This is called the "UI" layer in DDD literature, but it is also where things like JSON interfaces live...

In a backend service, the API used to make requests, and the JSON payloads for requests and responses, are the UI for the service. This was a major epiphany for me, too; in 35 years of development, including 15+ years of Web development, that had never occurred to me before.

I think that if I were starting new_poc (or any greenfield app) today, I'd use an architecture that was fundamentally based on Nick Sutterer's Trailblazer architecture. Brownfield apps would get the Growing Rails Applications in Practice treatment. Both were written after years of experience beating their heads against the same problems all Rails teams hit once their app outgrows the 15-minute-blog sweet spot.

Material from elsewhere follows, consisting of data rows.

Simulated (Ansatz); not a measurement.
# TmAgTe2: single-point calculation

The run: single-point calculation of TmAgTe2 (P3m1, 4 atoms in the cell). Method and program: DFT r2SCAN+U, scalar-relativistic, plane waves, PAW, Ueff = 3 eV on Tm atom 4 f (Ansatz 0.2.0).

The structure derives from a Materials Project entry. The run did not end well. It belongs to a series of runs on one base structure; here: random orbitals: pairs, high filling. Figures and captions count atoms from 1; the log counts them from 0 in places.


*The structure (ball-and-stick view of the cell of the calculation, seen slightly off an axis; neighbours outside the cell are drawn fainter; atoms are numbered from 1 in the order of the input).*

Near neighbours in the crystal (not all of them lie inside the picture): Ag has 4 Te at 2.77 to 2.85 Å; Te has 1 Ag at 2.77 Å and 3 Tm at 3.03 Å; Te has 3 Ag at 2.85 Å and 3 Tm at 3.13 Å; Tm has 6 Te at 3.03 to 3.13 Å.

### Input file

My project was started, as a research test-best, back just as Rails 3.2 was passing the torch to 4.0, and used Avdi Grimm's (Rails-3-in-the-details) Objects on Rails book's project as a jumping-off point. I experimented with a couple of different service layers, and (disastrously in retrospect) with Pivotal's unbuilt Rails dependency architectural feature. Were I to write a book about the experience, it would be more than sufficiently similar to the two I've cited for me to simply recommend them enthusiastically.

Hope that helps.


As for your tree above, I'd make a few observations. One of the very, very few things I agree with DHH's stated opinions on is that "good frameworks are extracted from working code". I see enough in this diagram to make me wonder if it's ever actually been implemented.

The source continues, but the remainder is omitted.